This  promotional booklet of 48 pages was published by the Oceanic Steamship Co. in1885, based upon several previous visits to Hawai'i  by Charles Warren Stoddard.
Apparrently, while the essential text, with the inclusion of passages from South Sea Idyls (Cruising the South Seas) was retained, the various editions varied in the iliustrations.

A new edition, slightly smaller at 46 pages, was issued in 1892  with an early photographic plate which depicting surf riding (?).
The book was reprinted in 1897, and a further edition published in 1901.

With the1897 and 1901 publications there was a change to the cover and added illustrations, some of which were coloured.
These later editions featured a coloured illustration of a surfboard rider framed by Diamond Head on the cover.

The 1901 edition also included a black and white photograph of  a Hawai'ian native holding a surfboard and wearing a malo (loincloth) on Waikiki Beach.
Tim DeLaVega accredits the photograph to Frank Davey, one of several known to be taken of Charles Kauha with his surfboard at Waikiki in April 1898, although none of him surf riding.
The photograph also appeared on a postcard published by the Island Curio Store, Honolulu, around this time.
The photographs and illustrations are not accredited.

- DeLaVega: Surfing in Hawai'i (2011), page 32.

In the introductory notes there is a brief mention of surfriding, in the original text Stoddard only refers to sea bathing.
There are some revelant descriptive passages of the island geography.

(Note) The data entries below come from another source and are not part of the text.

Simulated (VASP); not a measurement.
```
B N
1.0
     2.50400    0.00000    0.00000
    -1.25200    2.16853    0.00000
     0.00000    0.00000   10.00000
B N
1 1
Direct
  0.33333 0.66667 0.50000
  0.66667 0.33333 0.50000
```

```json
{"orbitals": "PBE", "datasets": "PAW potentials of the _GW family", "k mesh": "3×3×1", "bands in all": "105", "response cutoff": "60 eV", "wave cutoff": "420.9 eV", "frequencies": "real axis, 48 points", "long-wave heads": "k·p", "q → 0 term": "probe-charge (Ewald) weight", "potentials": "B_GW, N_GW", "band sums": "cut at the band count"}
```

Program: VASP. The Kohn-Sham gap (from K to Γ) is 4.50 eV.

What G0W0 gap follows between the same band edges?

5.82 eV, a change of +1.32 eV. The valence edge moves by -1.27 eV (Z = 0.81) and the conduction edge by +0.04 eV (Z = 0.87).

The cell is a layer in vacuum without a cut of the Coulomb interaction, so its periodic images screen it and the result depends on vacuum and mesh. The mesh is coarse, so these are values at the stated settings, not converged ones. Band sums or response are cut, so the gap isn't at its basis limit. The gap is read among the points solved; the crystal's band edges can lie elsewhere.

The fifth edition notes that some of Stoddard's original text has been adjusted following the fall of the Hawaiian Republic in 1897and annexation by the United States.

Also see:
1874 Charles Stoddard : Surfriding in Maui, 1867.

Biography
Charles Stoddard (1843-1909)  visited Hawaii between 1864 and 1867.
In 1869, he had his first Polynesian story published in The Overland Monthly, which lead to a collection published in America as South Sea
Idyls (1873) and in  the England as Summer Cruising in the South Seas (1874).
He returned to Hawai'i in 1885.

In the late 20th century, Summer Cruising in the South Seas  was noted for its homoerotic themes, fully discussed in Roger Austin's introduction to the 1987 edition.


Frontpiece #2


Native with Surf Board - Waikiki Beach.

Right: Title page [cropped]


Page V

INTRODUCTORY.

Many things have happened in the little island country of Hawaii, set far out in the wide Pacific, since 1885, the year when Charles
Warren Stoddard visited it and wrote " A Trip to Hawaii," still the best known and most admired book on these isles of the
Blessed.
His tender and sympathetic insight into the tropic people and all their concerns, his keen enjoyment and appreciation of all the varied phases of the delightful journey, his artist's eye to see and artist's hand to picture forth the beautiful aspects of nature where nature is most prodigal of her charms, all unite to make his writings on Hawaii dear to every one that loves the beautiful in nature and in literary art.

Page VI

So it becomes necessary to issue a fifth edition of this little volume and to alter the introduction to Stoddard's graceful chapters, so that it shall take note of these changes and testify to all the world that the charm of Hawaii is in itself, and not in its form of
government, that no revolution or political change can take away from the inherent enjoyableness of a trip to the land of afternoons, and to show how by increase of facilities it is now easier than ever before to visit all the many places of interest and delight in beautiful Hawaii Nei.

Page VII

But all too soon the excitement rises as to which of the passengers shall first convince himself that the sailors are right in saying
that the tiny cloud on the far horizon is really land.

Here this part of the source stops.